The TL;DR version? Chill the fuck out girl, it’s gonna get so good, even if it’s not for the reasons you think.
We were purposeless, devoid of trust and with a pretty tenuous hold on sanity. We had lost something that will never come back. That’s going to get easier to handle, as long as you have no illusions about that.
Life isn’t one of those tourist places where someone reminds you to take all your belongings with your upon exiting the ride. You don’t have to keep everything you came with, or even the things you picked up along the way (that includes relationships) but that doesn’t make it any more or less a ride.
I see now how you’d forgotten how to enjoy yourself a bit. I don’t blame you. 40 was looming and you’d still not done the thing. I’m sure by your reckoning I’ve still not done the thing, but honey, chill the fuck out. You’re still so locked into the very prevalent reality of when I have… then I will… Even when you think it’s not so? It’s so.
I’m not going to say anything to deter you from going to school though it will result in some trauma and you will not end up as a mechanic making large cash and surfing every year. It will result in a sense of accomplishment that comes from finishing something. I doesn’t sound huge, but it is. That eye on the prize mantra you’re going to inhale and exhale all day long to get through the bullshit is totally appropriate, but don’t get hung up on what you think the prize is.
And you know it already, but once you leave Powell River, you won’t be going back any time soon. A sanctuary at the end of the road is just a fancy way of describing a place to hide.
You’ve not learned to push yourself yet, and sometimes what feels like going backward is a actually forward movement. Ymir is the most home you’ve ever known and the girl going back there is not the one who left. You’ve proved you’re not an alcoholic and you’ll continue to discover how little your creativity is dependent on outside influences. It’s here. It’s always been. It doesn’t matter the geography, the view, the chair (though we need a better chair), the prompt, too much time, too little. Staying frustrated because of a perceived lack of ability is pointless.
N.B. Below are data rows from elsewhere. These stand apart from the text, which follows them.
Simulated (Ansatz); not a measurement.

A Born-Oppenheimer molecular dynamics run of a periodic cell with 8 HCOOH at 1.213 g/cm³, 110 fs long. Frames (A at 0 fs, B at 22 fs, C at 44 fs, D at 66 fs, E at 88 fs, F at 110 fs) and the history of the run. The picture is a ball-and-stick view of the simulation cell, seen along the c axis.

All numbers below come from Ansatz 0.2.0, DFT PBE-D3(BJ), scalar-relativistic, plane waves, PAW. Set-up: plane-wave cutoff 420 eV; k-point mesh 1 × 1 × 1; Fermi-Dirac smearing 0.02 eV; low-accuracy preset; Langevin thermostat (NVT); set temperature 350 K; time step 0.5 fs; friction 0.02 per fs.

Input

I’m going to publish a book soon. I applied for a grant, which might seem arrogant since I’ve not written the book yet, but sometimes a kick in the pants and accountability is what’s needed. I know you’ll consider a published book to be the thing, the arrival point, but it’s just part of the ride.
I know how unpalatable it is for you to say it out loud, but I’m a writer. I take full responsibility for everything that goes with admitting that. You’re not ready to. That’s okay. I am.